Some people are paranoid about going to a place like London, because of all the cameras. There is reputed to be 1.85 million CCTV cameras in the UK, or roughly one camera for every 32 people. Big brother is watching. People are being tracked wherever they go, it’s almost like an episode of “Person of Interest”. But let’s think about it for a minute. In London alone there are 10,524 CCTV cameras. The London Tube station network has over 13,000 CCTV cameras. That’s a whole lot of data, which even if it isn’t stored for any great length of time has to be processed.
The real problem? Too many low resolution cameras. It doesn’t matter how many low resolution cameras are installed in an area, if facial details or the characters on a license plate are blurred. Minimum specifications for traffic cameras are about 720 x 576 pixels. Is higher resolution any better? Consider the following photograph of Canary Wharf Station in London (Image courtesy of James Peacock (Creative Commons, flickr ID# 4056621356)). This 4272×2848 (12MP) image has a file size of 14.4MB.
Having cameras using high resolution photographs only gives an overview of what is happening (and most high resolution CCTV cameras are probably 3-5MP in resolution). Three extracted 100×100 sub-images are shown below. This shows the inherent difficulty associated with CCTV images – even high resolution ones. The first sub-image shows a person’s face, but not clear, and certainly not one that could be enlarged or used for facial recognition. The second sub-image shows some text large enough to be recognizable. The third sub-image vaguely shows a persons face, but is extremely dark due to the lack of uniform lighting in the photograph. It may be possible to extract generic information about a persons face, but a positive identification is extremely unlikely.
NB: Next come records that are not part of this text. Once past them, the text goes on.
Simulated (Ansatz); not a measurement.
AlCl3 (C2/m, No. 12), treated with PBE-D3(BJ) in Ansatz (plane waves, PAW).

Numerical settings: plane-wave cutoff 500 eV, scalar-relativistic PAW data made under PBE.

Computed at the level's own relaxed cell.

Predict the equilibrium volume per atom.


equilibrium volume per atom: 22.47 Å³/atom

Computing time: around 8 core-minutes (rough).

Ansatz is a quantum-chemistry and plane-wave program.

The biggest caveat? – facial recognition itself. Facial recognition algorithms are hindered by the constraints of the imaging device, e.g. poor/uneven lighting, low resolution images, or faces too far from the camera. It works quite well for full frontal faces, or those 20 degrees off, anything beyond that and it struggles.
What is really need is high-definition CCTV systems with hemispheric (360 degree) fields of view, optical zoom which can be triggered remotely, and some form of intelligent screening, not unlike “The Machine” from Person of Interest, a mass surveillance machine.